Do you get nervous when you step into court to represent the state government in such sensitive cases that have a larger impact on society?
I take it as a challenge. I feel like I am a warrior and each case is a war for me which has to be won.
Your thoughts on the competency of the Mumbai police in collecting evidence which will help you put up a watertight case in court?
It is the role of the investigating officer to collect the evidence. As regards the Mumbai police, they are good in some cases and they have to learn to build up the evidence in some cases. But, overall, the Mumbai police is one of the best in the country.
One of the accused in the case claims to be a juvenile and this has become a trend recently. A state government-appointed committee has recommended that the juvenile age be reduced from 18 years to 16 years. Do you think this should be done?
Previously, the juvenile age was 16 years. However, the international community thought that it should be increased to 18 years and this was adopted in India. This was done with a view to reform children and deter them from becoming hardened criminals.
Nowadays though, due to globalisation and the early knowledge of things through mediums like the internet, the physical age criteria is not sufficient. The past criminal record of the accused, his family background and the nature of the crime committed should also be taken into account when deciding whether the person should be given the benefit of juvenile status or not.

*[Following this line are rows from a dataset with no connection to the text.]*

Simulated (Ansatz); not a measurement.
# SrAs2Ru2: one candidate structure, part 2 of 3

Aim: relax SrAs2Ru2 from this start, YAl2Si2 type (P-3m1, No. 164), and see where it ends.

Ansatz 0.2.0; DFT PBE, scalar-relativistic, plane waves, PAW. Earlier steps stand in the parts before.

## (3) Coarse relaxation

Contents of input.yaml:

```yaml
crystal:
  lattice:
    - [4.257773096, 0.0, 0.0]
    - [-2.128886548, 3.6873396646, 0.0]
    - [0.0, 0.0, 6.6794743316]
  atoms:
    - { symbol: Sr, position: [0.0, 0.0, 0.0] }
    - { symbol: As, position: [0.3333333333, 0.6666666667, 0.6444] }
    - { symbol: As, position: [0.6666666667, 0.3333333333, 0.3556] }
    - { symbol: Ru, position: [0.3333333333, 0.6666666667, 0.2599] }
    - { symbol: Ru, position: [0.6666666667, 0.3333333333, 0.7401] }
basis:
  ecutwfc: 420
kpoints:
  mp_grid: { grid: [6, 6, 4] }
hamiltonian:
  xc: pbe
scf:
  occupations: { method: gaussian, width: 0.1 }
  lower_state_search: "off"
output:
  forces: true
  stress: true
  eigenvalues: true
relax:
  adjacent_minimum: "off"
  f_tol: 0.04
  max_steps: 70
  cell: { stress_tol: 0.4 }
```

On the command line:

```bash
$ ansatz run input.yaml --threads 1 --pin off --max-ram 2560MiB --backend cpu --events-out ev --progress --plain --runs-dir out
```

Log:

Do you think that the Mumbai gang-rape case is an open-and-shut case?
No case is an open-and-shut case. Evidence has to be led in the court and media reports cannot form the basis of a criminal trial. Evidence in the form of witnesses have to be produced before the court, to bring home the guilt of the accused. If not done properly, the courts could give the benefit of doubt to the accused who could even be acquitted.
While arguing for harsher punishment in the rape case involving former cop Sunil More, you had said that a message should be sent out that policemen are not above the law. What will your stand be in the photojournalist rape case?
It is very premature for me to comment on the issue.